I just love this hair-splitting exercise, and I am elated that the community is still looking for ways to make this speedy framework faster - things that I never got (nor bothered) to refine further. @xfra35 is right. Routes take up the bulk of the parsing time. Perhaps an array_diff_assoc()
on $this->hive['ROUTES']
within the config()
method can help?
More hair-spitting!
Here is data from a M3.Large server on AWS with locally installed redis vs. file cacheing
Mode | FileCache | Redis | FileCache | Redis |
---|---|---|---|---|
1 | 4.58 | 7.29 | ||
2 | 3.04 | 5.75 | ||
3 | 3.64 | 6.57 | 3.44 | 6.11 |
4 | 2.65 | 5.48 | 2.39 | 5.05 |
5 | 0.73 | 0.80 | 0.49 | 0.43 |
6 | 0.65 | 1.08 | 0.40 | 0.43 |
(Values are msec). APC opcache active. Caching where used is with redis.
The last two columns are with timing starting after the cache value is set so discounts the overhead of connecting to the cache (which needs to be distributed over all caching operations, not just configs). Interesting that the cache setup overhead is more than the file access.
After looking more into it, it turns out that most of the time is spent in $f3->set()
. And therefore the big gap observed between 3-4 and 5-6 in the previous test is mostly due to the fact that we replace 50 calls to $f3->set()
by 2.
I've made another test where we keep the 50 calls and the performance gain is smaller:
case | format | VPS (APC) | Local (File) |
---|---|---|---|
1 file not cached | .ini | 5.8 ms | 5.7 ms |
1 file not cached | .php | 3.5 ms | 4.4 ms |
1 file cached + 1 not cached | .ini | 5.2 ms | 4.6 ms |
1 file cached + 1 not cached | .php | 2.9 ms | 3.6 ms |
1 file cached | .ini | 2.4 ms | 3.6 ms |
1 file cached | .php | 2.4 ms | 3.6 ms |
Also I've added 2 more cases to compare $f3->set()
and $f3->route()
:
case | VPS | Local |
---|---|---|
50x set | 2.2 ms | 3.2 ms |
50x route | 1.2 ms | 0.8 ms |
Looks like if you want to speed up a bit things, you should first have a look at the set()
method.
When cache is enabled, this line takes most of the time spent in set()

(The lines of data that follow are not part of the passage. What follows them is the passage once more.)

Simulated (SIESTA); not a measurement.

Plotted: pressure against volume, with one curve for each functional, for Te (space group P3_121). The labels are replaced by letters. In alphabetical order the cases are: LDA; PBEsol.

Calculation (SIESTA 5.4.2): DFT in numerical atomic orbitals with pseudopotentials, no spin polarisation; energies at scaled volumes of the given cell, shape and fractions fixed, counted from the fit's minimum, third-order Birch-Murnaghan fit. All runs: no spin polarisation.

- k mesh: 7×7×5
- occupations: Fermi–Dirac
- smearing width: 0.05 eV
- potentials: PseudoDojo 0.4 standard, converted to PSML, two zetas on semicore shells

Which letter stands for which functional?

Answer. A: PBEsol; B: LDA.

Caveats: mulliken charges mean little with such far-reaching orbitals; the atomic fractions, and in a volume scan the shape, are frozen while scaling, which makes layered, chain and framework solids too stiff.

. If we skip the $cache->exists
, we get:
case | format | VPS (APC) | Local (File) |
---|---|---|---|
1 file not cached | .ini | 5.6 ms | 3.3 ms |
1 file not cached | .php | 2.6 ms | 2.1 ms |
1 file cached + 1 not cached | .ini | 4.1 ms | 2.2 ms |
1 file cached + 1 not cached | .php | 2.2 ms | 1.4 ms |
1 file cached | .ini | 1.9 ms | 1.2 ms |
1 file cached | .php | 1.7 ms | 1.2 ms |
case | VPS | Local |
---|---|---|
50x set | 1.6 ms | 1.0 ms |
50x route | 1.0 ms | 0.8 ms |
Please draw some conclusions.. I'm a bit confused about what we're trying to solve here ^^
The original question was whether there is a performance hit when using configs because the contents don't benefit from the opcode cache and instead have another fie read. I think we've demonstrated that that is true, but that the caching of configs is complicated, and much of the performance is in the parsing - moreso than in the retrieval of the configs from the file or the cache.
I think the horse is dead. To properly realize the performance gains, the routes and globals need to be handled separately and the implementation is application specific (i.e. Are there multiple route config files? Are the globals prefixed? what about maps?)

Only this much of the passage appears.